Dividend policy
On 31 March 2015 The Management Board of the Bank adopted the new version of "Principles of management of capital adequacy and equity in PKO Bank Polski SA and PKO Bank Polski SA Group", which encompass i.e., the dividend policy.
The general principle of the Bank’s dividend policy is the stable execution of dividend payments over a long period in keeping with the principle of prudent management of bank and in line with the Bank’s and the Group’s financial capabilities. The objective of the dividend policy is to optimally shape the Bank’s and the Group’s capital structure, taking into account the return on capital employed and its cost, capital requirements related to development, accompanied by the necessity to ensure an appropriate level of the capital adequacy ratios.
Dividend policy implies the possibility of carrying out payments from the Bank's profit for shareholders in the long term in the amount of the excess capital above the minimum capital adequacy ratios with an additional capital cushion. Dividend policy takes into account factors related to the operations of the Bank and other entities from the Group, and in particular the supervisory requirements and recommendations in terms of capital adequacy
Capital adequacy ratios determining the dividend criteria are:
- the capital adequacy ratio of the Bank and the Group will be above 12,5% and
- the common equity Tier 1 ratio of the Bank and the Group will be above 12%.

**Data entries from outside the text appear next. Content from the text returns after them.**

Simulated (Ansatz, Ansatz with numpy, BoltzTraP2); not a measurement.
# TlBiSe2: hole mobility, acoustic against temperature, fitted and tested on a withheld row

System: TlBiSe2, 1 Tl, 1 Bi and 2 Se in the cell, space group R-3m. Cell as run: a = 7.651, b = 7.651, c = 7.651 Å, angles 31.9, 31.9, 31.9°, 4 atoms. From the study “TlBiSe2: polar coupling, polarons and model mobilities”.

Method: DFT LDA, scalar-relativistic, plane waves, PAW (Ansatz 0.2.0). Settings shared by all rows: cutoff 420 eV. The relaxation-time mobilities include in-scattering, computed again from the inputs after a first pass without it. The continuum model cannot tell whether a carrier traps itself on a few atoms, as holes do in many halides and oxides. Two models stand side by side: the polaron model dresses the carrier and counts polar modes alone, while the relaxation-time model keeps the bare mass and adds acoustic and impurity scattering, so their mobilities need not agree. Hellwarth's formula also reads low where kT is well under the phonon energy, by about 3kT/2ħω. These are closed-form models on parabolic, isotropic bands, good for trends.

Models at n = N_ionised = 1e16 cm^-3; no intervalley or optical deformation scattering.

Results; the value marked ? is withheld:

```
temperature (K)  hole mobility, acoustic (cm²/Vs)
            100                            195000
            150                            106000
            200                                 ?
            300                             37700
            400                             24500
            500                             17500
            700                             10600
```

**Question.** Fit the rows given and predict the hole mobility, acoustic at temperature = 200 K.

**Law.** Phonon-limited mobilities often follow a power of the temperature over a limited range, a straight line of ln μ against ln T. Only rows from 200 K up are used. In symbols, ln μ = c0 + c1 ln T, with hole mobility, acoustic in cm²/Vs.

These principles were approved by the Supervisory Board on 6 May 2015.
On 31 March 2015, the Bank received recommendation from the PFSA to stop the entire profit of PKO Bank Polski SA generated in the period from 1 January 2014 to 31 December 2014 - until the establishment of the supervisory authority the amount of additional capital requirement for the Bank. PFSA expected submission of the opinion in this regard by the Management Board and the Supervisory Board.
On 7 April 2015 Management Board and on 8 April 2015 the Supervisory Board adopted resolutions on the application of PFSA’s recommendation within the scope of their competencies. The Bank informed that in accordance with Article 395 § 2 point 2 of the Commercial Companies Code (KSH), the decision regarding the distribution of profit belongs to the Ordinary General Shareholders’ Meeting.
On 23 October 2015, the Management Board received from the PFSA recommendation concerning the amount of the additional requirement of own funds. PFSA recommended the maintenance of the Bank's own funds to cover the additional capital requirement at the level of 0.76 p.p. in order to hedge risk arising from foreign currency mortgage loans, which should consist of at least 75% of Tier1 capital (equivalent to 0.57 pp.). This means that:
- minimum capital ratios of the Bank taking into account the additional capital requirement recommended by the PFSA are: T1=9+0.57=9.57%, TCR=12+0.76=12.76%,
- capital ratios of the Bank taking into account the additional capital requirement in the context of dividend policy recommended by PFSA are:
- The criteria for payment up to 50% profit for 2014 r.: CET1=12+0.57=12.57%, TCR=12.5+0.76=13.26%,
- The criteria for payment up to 100% profit for 2014 r. : CET1=12+0.57=12.57%, TCR=15.5+0.76=16.26%.
This recommendation should be respected by the Bank from the date of receipt of the appeal until cancellation- i.e. until the PFSA considers - based on the analysis and evaluation of the supervisory board - that risk associated with FX mortgage loans, being the reason of the imposition on the Bank additional capital requirement, has significantly changed. PFSA recommended also the retention by the Bank of at least 50% of the profit generated in the period from 1 January 2014 to 31 December 2014.
Dividend payment
On 25 June 2015, the Ordinary General Shareholders’ Meeting of PKO Bank Polski SA decided about the distribution of net profit of PKO Bank Polski SA for the year 2014 and retained earnings from previous years, allocating the profit in accordance with the recommendation of the Bank’s Management Board for the supplementary and reserve capital and leaving the undivided amount of PLN 1 250 000 thousand for dividends to shareholders. Resolution of the Ordinary General Shareholders’ Meeting of the Bank on the distribution of profit for 2014 was consistent with the recommendation of the PFSA dated 31 March 2015.